Yesterday, starting at 1pm and stretching long into the night, the Massachusetts Legislature’s Joint Committee on the Judiciary held a hearing on pending legislation, including on many privacy and surveillance-related bills. Members of the public started lining up more than an hour beforehand, trying to get on the list to testify not just on the privacy bills but on domestic violence protections, transgender rights, immigrant rights and animal cruelty. By 1pm, the crowd numbered in the hundreds, and the room was obviously not going to hold all of us, so we got moved to the much larger Gardner Auditorium which (just about) held everybody.
After I posted an article giving Digital Fourth’s view on the wiretapping law on Blue Mass Group, Massachusetts’ largest Democratic blog, we got some attention from Mr. Brad Puffer, Director of Communications for the Mass Attorney General’s office. They seem put out. Maybe they didn’t like the lede, “Coakley Channeling the NSA?” 🙂
The above blog post includes inaccuracies that are highly misleading about the changes our office has proposed to the currently outdated Massachusetts wiretap law. Updating the wiretap law is a critical tool to combatting gang violence, gun violence, human trafficking, and many other violent crimes that undermine public safety in our communities. And equally important to what it does, is what it does not do. One thing it does not do is alter in any way the many safeguards already put in place under the current wiretap statute to protect against abuse.

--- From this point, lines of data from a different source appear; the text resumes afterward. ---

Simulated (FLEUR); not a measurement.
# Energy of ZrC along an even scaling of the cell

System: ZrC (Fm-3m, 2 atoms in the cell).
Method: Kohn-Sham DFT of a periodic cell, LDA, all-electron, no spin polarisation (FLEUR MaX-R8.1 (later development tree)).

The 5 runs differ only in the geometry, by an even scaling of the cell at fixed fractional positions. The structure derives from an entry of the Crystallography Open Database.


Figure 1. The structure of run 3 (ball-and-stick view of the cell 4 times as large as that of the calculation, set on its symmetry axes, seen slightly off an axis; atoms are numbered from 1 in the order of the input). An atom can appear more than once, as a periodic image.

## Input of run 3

I will explain some of the benefits of this new law further below, but first want to correct some of the inaccuracies in this blog post:
1) The proposed update to the wiretap law does not legalize mass interception of telecommunication switching stations. Each wiretap must be applied for and authorized individually by a Superior Court judge.
2) Marijuana possession is not eligible for a wiretap. Only serious designated felonies in the statute would be covered. According to federal law, only crimes with a minimum one year prison sentence are eligible for a wiretap.
The current wiretap law has not been updated since 1968, back when criminal activity and technology was vastly different. In 1968, the law was focused on “organized crime.” A 2011 SJC decision that upheld the suppression of statements obtained by a wire interception during a murder investigation stated very clearly that the investigation and prosecution of some of today’s most destructive crimes, including street violence, are hampered by this antiquated statute. The SJC urged an update to the law.
The updates we seek are common-sense and concise, including:
• Bringing the law up to date with technology: The legislation acknowledges that today communication is largely electronic and wireless. By updating the definition of “wire communication,” the bill makes explicit the law’s application to cellular and text technology without tailoring the definition so narrowly as to foreclose future technological developments.
• Removing the organized crime requirement: Currently, criminal activity that is the subject of a wiretap must have a connection to organized crime. The majority of street violence and gun crimes today, though often tied to looser organizations, nevertheless lack the traditional hallmarks of organized crime.
• Including additional violent or egregious crimes as designated offenses: Prior to seeking a warrant for a wiretap, law enforcement must establish probable cause that a “designated offense,” as defined in the statute, has been committed. The current list of designated offenses does not include some of the most violent and egregious crimes that law enforcement must investigate and prosecute today—and that the Legislature has correctly passed since the law’s inception— including human trafficking; firearms offenses; and child pornography offenses.
The law also maintains extensive safeguards that already exist under current law. First, any wiretap must be requested and signed by either the elected Attorney General or District Attorney and then authorized by a Superior Court judge. The judge can only authorize a wiretap for serious felonies where there is probable cause that a designated offense has been committed, and after all other investigative techniques have been exhausted or will not be successful. There are additional safeguards that ensure that only the conversations with direct correlation to the alleged crime are recorded and then permissible in any legal action.
For all of these reasons, these updates are supported by district attorneys, police, mayors, and many other community leaders who know that the only way that we will be able to better keep our communities safe is to give our investigators effective tools, with proper safeguards, to take the most dangerous criminals off the streets.
You can find more information about the proposed bill here:
Director of Communications
Office of Massachusetts Attorney General Martha Coakley
Did we hit a nerve here?
Let’s take the assertions in the Puffer piece one by one.
Want to know the details of what the new Coakley bill, An Act Updating the Wire Interception Law, really includes? Wonderful. I can already tell we’re going to be friends.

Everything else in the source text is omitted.